Hugh Winkler holding forth on computing and the Web

Monday, September 26, 2005

Technorati. Sigh.

If I do a Technorati search for some URL (say, this blog), I get the Technorati search page. In the upper right I notice an image "Add to watch list". That's right, if I click the link, the browser will do an HTTP GET on URL http://technorati.com/watchlist/add/hughw.blogspot.com, and change my watch list. I guess it must be a good thing that the above URL modifies your watchlist, not mine, if you click it. Although a lot of people would call it a bad thing for your identity cookie to make an URL identify one resource for me, another resource for you. I guess if you're going to introduce side effects for GET, you might as well fix it by making the URI identify multiple resources.

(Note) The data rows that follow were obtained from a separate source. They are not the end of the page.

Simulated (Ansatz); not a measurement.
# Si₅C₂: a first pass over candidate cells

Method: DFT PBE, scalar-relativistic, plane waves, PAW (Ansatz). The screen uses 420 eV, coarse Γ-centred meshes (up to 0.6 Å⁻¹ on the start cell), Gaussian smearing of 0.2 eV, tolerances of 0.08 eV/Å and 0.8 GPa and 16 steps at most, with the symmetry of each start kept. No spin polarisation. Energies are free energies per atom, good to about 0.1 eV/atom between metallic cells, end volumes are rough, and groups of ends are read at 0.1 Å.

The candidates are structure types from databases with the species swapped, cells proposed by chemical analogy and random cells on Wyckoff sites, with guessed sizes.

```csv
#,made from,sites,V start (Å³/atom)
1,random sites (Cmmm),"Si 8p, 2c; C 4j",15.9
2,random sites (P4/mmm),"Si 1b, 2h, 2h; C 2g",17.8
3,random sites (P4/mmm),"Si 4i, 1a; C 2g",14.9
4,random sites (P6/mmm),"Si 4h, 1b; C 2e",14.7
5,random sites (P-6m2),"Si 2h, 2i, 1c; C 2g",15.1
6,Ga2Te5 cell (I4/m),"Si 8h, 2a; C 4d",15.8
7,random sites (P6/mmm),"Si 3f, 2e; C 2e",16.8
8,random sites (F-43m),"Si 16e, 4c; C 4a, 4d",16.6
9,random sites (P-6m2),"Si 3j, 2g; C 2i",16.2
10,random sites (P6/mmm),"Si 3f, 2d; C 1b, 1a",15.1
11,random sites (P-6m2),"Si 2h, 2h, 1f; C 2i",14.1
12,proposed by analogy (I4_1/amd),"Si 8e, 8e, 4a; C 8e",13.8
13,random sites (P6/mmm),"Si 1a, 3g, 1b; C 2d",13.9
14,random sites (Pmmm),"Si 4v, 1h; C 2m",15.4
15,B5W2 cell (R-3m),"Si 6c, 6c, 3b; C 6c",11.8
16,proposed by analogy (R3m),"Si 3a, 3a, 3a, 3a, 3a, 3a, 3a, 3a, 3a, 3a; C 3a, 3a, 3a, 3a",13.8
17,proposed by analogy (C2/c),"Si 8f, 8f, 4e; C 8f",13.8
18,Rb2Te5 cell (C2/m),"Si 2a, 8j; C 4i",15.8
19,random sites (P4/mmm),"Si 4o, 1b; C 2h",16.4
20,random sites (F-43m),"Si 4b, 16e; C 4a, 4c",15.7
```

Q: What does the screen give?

Update: I could be off base with the side effects argument. The side effect of clicking the link N times really is the same as clicking it once, which is all RFC 2616 asks. Something in me reacted to having clicking a link change some state, but I guess I shouldn't get my panties in a bunch about it. Still, the URL identifies your watch list for you, and my watch list for me. That's wrong, isn't it?

3 comments:

Mark Baker said...

You were right to begin with; it's bad for GET to have a state-changing result like the one you describe (i.e. one whereby the responsibility of the change falls on you). See section 9.1.1 of RFC 2616 instead of 9.1.2.

Anonymous said...

You've described idempotency, actually. HTTP does require that GET is safe as well. Specifically, that the user is intending and aware that the effects will occur when the GET is done. Watchlist modification is not in that camp.

WRT to the RESTfulness of the URI, it's up to the server to define the authority of the URIs they generate... so who can complain? :)

--
...jsled
http://asynchronous.org/jsled

hughw said...

Got it, guys. I knew in my bones it was wrong. Just can't read a spec.